Ds1 aged 11 is a happy enthusiastic sort of fellow. He is at a high performing comprehensive in London. We were given a pep talk at the beginning of the year as in There is no such thing as no homework, there is always something your child could be getting on with...Supervise like crazy etc etc.

However, despite a bit of a weekend pile-up quite often he seems to be finishing his homework within 30 mins on weeknights. He is getting B's not A's, but he is perfectly happy to achieve what he is achieving. There are no issues with doing the work, just that it is not really taking him as long as it could..He does extra-curricular activities most evenings, not especially sociable at home (ie: has no local friends visiting).

I'm not sure whether I should just go with this hanging around business...or start scheduling his free time a bit more if he doesn't have any obvious homework. He also plays two instruments, and sings in choir at school, so has quite a lot of time taken up at weekend with stuff to do with that...

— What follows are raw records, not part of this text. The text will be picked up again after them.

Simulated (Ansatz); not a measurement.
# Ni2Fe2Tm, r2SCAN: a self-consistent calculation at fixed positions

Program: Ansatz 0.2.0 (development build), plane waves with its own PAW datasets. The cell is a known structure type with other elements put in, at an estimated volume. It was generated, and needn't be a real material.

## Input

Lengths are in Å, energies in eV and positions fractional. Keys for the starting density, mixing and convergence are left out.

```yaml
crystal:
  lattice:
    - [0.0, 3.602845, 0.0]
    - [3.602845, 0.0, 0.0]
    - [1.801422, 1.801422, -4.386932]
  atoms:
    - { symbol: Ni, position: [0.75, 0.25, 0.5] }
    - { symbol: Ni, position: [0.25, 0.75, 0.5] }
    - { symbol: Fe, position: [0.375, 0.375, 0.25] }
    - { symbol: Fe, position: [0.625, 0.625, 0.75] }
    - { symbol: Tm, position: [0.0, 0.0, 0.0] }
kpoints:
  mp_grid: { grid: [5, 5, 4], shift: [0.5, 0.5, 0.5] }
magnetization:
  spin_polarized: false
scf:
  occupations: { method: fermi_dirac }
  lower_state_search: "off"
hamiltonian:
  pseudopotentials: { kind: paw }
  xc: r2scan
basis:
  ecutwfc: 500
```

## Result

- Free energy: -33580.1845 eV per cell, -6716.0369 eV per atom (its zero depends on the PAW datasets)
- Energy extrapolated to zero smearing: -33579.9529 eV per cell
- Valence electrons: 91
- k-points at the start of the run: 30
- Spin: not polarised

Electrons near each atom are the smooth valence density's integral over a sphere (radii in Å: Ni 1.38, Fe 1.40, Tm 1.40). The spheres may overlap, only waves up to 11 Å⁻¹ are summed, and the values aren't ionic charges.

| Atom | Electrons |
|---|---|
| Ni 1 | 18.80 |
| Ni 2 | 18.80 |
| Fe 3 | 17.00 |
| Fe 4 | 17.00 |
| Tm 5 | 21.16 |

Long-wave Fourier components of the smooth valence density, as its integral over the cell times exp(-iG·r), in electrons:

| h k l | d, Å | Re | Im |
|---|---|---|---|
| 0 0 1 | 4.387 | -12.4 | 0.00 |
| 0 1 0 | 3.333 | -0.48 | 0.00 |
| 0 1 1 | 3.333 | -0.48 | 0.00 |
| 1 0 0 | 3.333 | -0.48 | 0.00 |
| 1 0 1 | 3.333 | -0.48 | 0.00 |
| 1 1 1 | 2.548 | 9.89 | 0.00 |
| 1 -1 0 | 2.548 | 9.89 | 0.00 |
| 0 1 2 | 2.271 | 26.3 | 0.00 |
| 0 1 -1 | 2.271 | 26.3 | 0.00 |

I suppose what I am asking is...could it be a good thing to just let him get bored, and find his own interests/possibly meet up with some friends, in the absence of loads of formal homework, or should I be forcing him to up his game, learn more vocab, go over his Maths, insist on more practice, take him swimming.

I know what it feels like to be nagged and hasselled; I don't want to spoil what may be necessary downtime after school, he loves to chat, and just relax in his room with a book sports pages But I am worried he is just a bit of a procrastinator and needs to be given more prodding to achieve get down to things. I just hate the idea of being a ranting pushy mum.

swanthingafteranother Fri 19-Oct-12 09:35:34

blush I started this thread after reading the Oxbridge material thread. I am beginning to wonder if I am underambitious...hmm

swanthingafteranother Fri 19-Oct-12 09:38:17

Not that the OP who started that thread was ranting or pushy, I hasten to add, must more that I am just beginning to wonder whether I haven't understood the "rules of the game". This was sparked off by meeting another mum in the supermarket who told me her child was in top sets for everything, and got straight A's for everything, and she had told him, no after school activities if his grades started to slip shock. Maybe she had the right motivational angle which had inspired her child to do his absolute best.

Lancelottie Fri 19-Oct-12 09:42:38

That hits home (guilty as well). Here the serious pep talk didn't happen till Year 12, though (and DS1 has taken it to heart to the point that he claims he has no time to come and wash up because 'there's no such thing as no homework'. Right. Pull the other one, matey).

TBH after the time we had of it with DS1, I was happy for DS2 to bumble along doing what homework needed to be done for year 8, and upping his game for yr 9 when they were establishing sets for maths and science.

Notquite Fri 19-Oct-12 09:44:34

I think if he's doing his homework & getting Bs in year 8 (isn't he 12 if he's in yr 8?). He won't be falling behind so will be able to raise his game later if needs be. He's also doing purposeful extra-curricular stuff, I wouldn't worry too much.

Lancelottie Fri 19-Oct-12 09:47:09

You do sort of need to keep tabs on whether the school expects too little of your child (at our school, anyway). We found DS1 was predicted Cs in maths and graphics, for instance, and that the school was therefore quite happy for him to turn in C grade work. We (ahem) pushed him harder, and he managed an A in one and A* in the other.

swanthingafteranother Fri 19-Oct-12 10:09:08

Yes, you are right Notquite of course, he is 12grin not 13 till April either...

lance I love the bumbling along, I think we are family of bumblers in some respect. I suppose I have this deep seated fear of "pushing" ds or my other children (ds2 has ASD and he is 10), dunno why I assume they will have this innate self righting capacity.

Anyway, I think the answer is to just set a few more boundaries on the practice and homework time, and try and use the "free time" constructively, cooking conversation exercise rather than him just being at a loose end. I do get the feeling he is a bit bored at home,and waiting for something, anything to happen, that is why he seems to love all these extra-curricular things, possibly because he likes being kept busy. He certainly seems to really enjoy school.